NYPD, City Council spar at oversight hearing on Mayor Adams' blueprint to end gun violence
NEW YORK -- Ending gun violence in the Big Apple was the topic of a heated oversight hearing on Wednesday at City Hall.
As CBS2's Natalie Duddridge reported, council members grilled the NYPD's top brass.
"We are trying to stop the precursors for violence and criminal activity," Police Commissioner Keechant Sewell said.
"But you're not answering those problems," Council member Tiffany Caban responded.
Caban and others went head to head with Sewell and Deputy Mayor Philip Banks during the virtual hearing over Mayor Eric Adams' new safety plan, which includes adding officers to stop the flow of illegal guns.
"Tell the public what you're relying on to make these really impactful, important decisions that affect predominantly Black and brown low-income New Yorkers," Caban said.
Adams' blueprint brings back a new version the controversial anti-crime street unit, now called Neighborhood Safety Teams, to fight spiking crime.
"These anti-crime teams are not the anti-crime teams of old. They look different. They're vetted different. There's significant oversight," Sewell said.
The plan received some support from the council.
"It seems like it can work. We have to do something and this is a good start," Councilman Bob Holden said.
But there was also pushback.
"With all due respect, you just changed the name, you changed the personnel, but the policy ... you even want to bring back broken windows," Councilman Charles Barron said.

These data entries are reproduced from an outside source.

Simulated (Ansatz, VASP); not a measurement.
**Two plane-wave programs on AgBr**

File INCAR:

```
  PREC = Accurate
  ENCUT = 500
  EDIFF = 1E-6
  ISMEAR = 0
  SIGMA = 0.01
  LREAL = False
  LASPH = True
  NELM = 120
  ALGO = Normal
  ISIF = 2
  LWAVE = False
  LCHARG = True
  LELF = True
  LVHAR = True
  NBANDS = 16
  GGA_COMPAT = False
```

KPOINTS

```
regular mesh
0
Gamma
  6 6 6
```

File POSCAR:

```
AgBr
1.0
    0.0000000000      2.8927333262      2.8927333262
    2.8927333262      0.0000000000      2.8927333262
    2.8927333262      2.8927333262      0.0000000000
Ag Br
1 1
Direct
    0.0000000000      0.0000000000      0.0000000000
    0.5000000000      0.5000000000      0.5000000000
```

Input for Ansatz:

Barron said the broken windows theory is a recipe for race-based enforcement. These quality-of-life offenses include things like turnstile jumping and public urination.
The Legal Aid Society says arrest data from 2021 shows 90 percent of the more than 1,500 broken windows arrests were Black and brown New Yorkers. But the mayor and NYPD have promised the new teams have gone through additional training and a strict selection process.
"Reviewed body camera footage of these officers' encounters, whether they treated people with dignity and respect, whether they applied the law correctly," NYPD Chief of Department Kenneth Corey said.
The NYPD says since the program started in mid-March, there have been 84 arrests and at least 20 guns have been taken off the streets.
The NYPD was also pressed on a number of other proposals, including using facial recognition and new technologies to identify people who carry guns. No exact dollar figure was given on how much the program will cost.